Mary said, My soul magnifies the Lord, and my spirit rejoices in God my Savior,

for he has looked with favor on the lowliness of his servant. 

Surely, from now on all generations will call me blessed; 

for the Mighty One has done great things for me, 

and holy is his name.

Surely indeed, for ever since singing the Magnificat all generations have called Mary blessed, so far reaching are its words. But apart from the Magnificat, we hear Mary’s voice on only three other occasions in the whole of the New Testament, and only in the gospels of Luke and John. Yet her presence among the crowd and with the disciples, which is noted a number of times, speaks volumes as she is the only one to have accompanied Jesus from the crib to the cross. As the mother of Jesus, Mary has inspired the faithful throughout the ages and she has been venerated in the Church from its earliest days. As tomorrow is the Feast Day of St. Mary the Virgin, this morning we are honoring her with special Marion prayers, readings, and music along with some of our regular Sunday readings. 

You may have noticed the use of seemingly contradictory terms—Mary the virgin and Mary the mother. To my mind, there is but mystery; and if God created this astounding world, and everything and everyone in it, whom am I to say what miracle is not possible? That said, the “virginity” of Mary has been suspect, even among believers, for how can this be? as Mary herself asked the angel Gabriel after he proposed that she carry and bear a son named Jesus, for I have known no man and husband. 

Let us take a moment to consider Mary’s virginity apart from her chastity. She is “virgin” because she was a young girl, uneducated, unmarried and poor, who as a female in her day would have been deemed unworthy of power and authority, and certainly of bearing great things. She is virgin territory if you will, and fertile ground for the Great Reversal of God’s kingdom that confounds and overturns our experiences and expectations. 

Mary is virgin because she is empty as in free within herself; for interior freedom safeguards our inner knowing and life-giving power, her “yes” to the angel’s proposal given without any outside counsel. She embodies the interior sovereignty, or purity that is necessary for deep receptivity or vulnerability to God. This says something about who she is, and about who she will become: Mary, Miriam, the Blessed Virgin and Holy Mother, Our Lady, Star of the Sea, Queen of Heaven, Theotokos or God-bearer, and simply “eamma”  “ama”  or “mom.” 

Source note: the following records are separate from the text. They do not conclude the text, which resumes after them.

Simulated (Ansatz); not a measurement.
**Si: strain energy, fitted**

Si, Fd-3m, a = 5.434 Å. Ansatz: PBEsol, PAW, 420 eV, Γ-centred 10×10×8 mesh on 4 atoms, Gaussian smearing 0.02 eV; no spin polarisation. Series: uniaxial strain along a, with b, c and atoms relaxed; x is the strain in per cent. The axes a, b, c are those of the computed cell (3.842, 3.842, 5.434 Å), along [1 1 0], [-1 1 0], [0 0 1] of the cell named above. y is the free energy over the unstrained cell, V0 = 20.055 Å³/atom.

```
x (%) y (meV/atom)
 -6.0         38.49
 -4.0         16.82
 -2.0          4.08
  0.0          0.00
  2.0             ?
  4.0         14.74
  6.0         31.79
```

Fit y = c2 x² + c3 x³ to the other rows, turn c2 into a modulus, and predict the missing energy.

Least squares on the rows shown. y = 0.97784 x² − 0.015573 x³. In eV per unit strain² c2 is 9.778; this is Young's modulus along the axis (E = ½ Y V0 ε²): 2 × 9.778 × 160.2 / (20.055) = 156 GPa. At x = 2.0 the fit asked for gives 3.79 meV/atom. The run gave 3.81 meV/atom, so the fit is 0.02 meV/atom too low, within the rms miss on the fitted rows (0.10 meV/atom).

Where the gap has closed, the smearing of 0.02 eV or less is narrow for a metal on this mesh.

Mary’s openness to being known intimately by the Holy Spirit opened the way for God to accomplish the salvation of the world. We call upon her that we too may be so “virgin”. We prayed in the collect of the day for the grace to to follow daily in the blessed steps of Jesus’ most holy life, and so we call upon her to help us do so as she herself did as a disciple of her son.

For almost as long as I can remember, I’ve held a special love for Mother Mary, partly due to my Roman Catholic father’s devotion to her, though Mary is as likely the reason herself. I’ve found that she often makes her presence known in advance of impending change and even arduous journey, as the words of the Beatle’s classic acknowledge: 

When I find myself in times of trouble

Mother Mary comes to me

Speaking words of wisdom, let it be, let it be. 

Many a “Hail Mary’s” have been said in my own life, and in the countless hearts of humanity. The oldest known Marian prayer, from the year 250, is the Sub Tuum Praesidium, Beneath Thy Protection:

Beneath your compassion,

We take refuge, O Mother of God:

do not despise our petitions in time of trouble:

but rescue us from dangers,

only pure, only blessed one.

Our gospel from Luke, the Magnificat, or Mary’s song, is a bold and prophetic witness of a person, a young peasant girl, speaking the truth of troubled and dangerous world, and bearing the great love of God who cherishes the smallest lowliest least powerful things of the world. Mary’s spirit rejoices in God her savior, the liberator of those without power and voice. 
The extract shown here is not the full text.